There are a few things common about the people whose writings have been dropped from the school curriculum by the new textbooks revision committee. Women, authors belonging to Dalit or other backward communities, or even those leaning towards the Left, those that have consistently upheld the constitutional values of the society, preached equality in their writings, and have a scientific temperament have been ignored. Now take a look at the people whose writings have been newly added to the textbooks, and it is comparing apples to oranges.

Besides RSS founder KB Hedgewar, texts by contemporary Hindu nationalists like Chakravarti Sulibele — whose only qualification is that he is a BJP proponent — have been included in the syllabus. Our students are expected to learn the lessons written by the same people who claimed that the new Rs 2,000 notes which came in during demonetisation had microchips in them. Those who become economists during demonetisation, and military strategists when China attacks India are seen as authors of enough repute to be imparting knowledge to our future generations. Chameleons of convenience who connive to further propagate one world view and one agenda have made the cut.

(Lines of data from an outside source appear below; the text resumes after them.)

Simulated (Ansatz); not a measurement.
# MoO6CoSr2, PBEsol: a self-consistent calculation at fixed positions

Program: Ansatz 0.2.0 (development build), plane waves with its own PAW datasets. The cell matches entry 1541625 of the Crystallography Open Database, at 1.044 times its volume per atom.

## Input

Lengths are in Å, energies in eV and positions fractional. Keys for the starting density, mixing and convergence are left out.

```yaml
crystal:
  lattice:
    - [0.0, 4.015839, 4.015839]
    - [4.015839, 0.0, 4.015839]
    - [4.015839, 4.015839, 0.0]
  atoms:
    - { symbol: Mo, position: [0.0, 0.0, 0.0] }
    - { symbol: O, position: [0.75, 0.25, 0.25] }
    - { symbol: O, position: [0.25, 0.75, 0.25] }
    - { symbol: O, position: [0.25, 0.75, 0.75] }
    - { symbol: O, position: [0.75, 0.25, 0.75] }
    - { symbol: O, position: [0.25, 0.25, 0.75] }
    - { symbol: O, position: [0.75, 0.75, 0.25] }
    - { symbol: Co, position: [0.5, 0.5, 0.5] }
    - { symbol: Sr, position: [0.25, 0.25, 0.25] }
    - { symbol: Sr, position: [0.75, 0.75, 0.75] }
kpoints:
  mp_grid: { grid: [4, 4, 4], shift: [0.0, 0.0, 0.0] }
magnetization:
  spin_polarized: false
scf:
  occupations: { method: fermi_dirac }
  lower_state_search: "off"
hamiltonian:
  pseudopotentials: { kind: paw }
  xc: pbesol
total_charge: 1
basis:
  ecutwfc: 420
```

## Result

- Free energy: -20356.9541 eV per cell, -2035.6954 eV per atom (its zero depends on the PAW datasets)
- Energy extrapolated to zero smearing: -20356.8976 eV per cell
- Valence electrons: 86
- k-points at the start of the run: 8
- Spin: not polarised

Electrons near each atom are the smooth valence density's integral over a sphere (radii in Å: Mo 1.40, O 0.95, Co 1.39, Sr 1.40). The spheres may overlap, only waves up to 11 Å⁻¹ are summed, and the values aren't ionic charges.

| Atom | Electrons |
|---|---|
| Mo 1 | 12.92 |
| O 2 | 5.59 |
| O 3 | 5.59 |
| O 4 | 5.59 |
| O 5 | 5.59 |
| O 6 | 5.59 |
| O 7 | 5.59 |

The question which begs to be asked, is why is a person with no area expertise writing about a revolutionary hero like Bhagat Singh? It is not like we are deficient of academicians who have actually done proper research on the freedom fighter. In fact, it was a chapter by one such scholar, G Ramakrishna, that was dropped to be replaced with Sulibele. 

Erasure of all things non-Hindu

Besides these apparent transgressions against academic integrity, the committee has also made sure to wipe out all traces of important philosophers who historically moved away from the fold of Hindu dharma. For instance, the text on Narayana Guru, who preached equality and led a reform movement against the caste injustices in Kerala, was dropped from the books. Then you have Basavanna, the 12th century philosopher who formed the Lingayat religion. The new textbooks alludes that Basavanna underwent an upanayanam (a brahminical ritual for a boy’s ‘initiation’ into adulthood), following which he received a ‘lingadeekshe’ in the presence of a Shaiva guru, before developing the Veerashaiva Lingayat math. But this is a clear distortion of history, because Basavanna never received an upanayanam. Besides, he had established the Lingayat Dharma as a separate religion like Buddhism and Jainism, unlike the story they are trying to propagate through these textbooks — that Lingayatism is a sub-sect of the Hindu dharma. There is also no mention of how Basavanna was against the Hindu caste system or how masses of Lingayats were massacred for their beliefs.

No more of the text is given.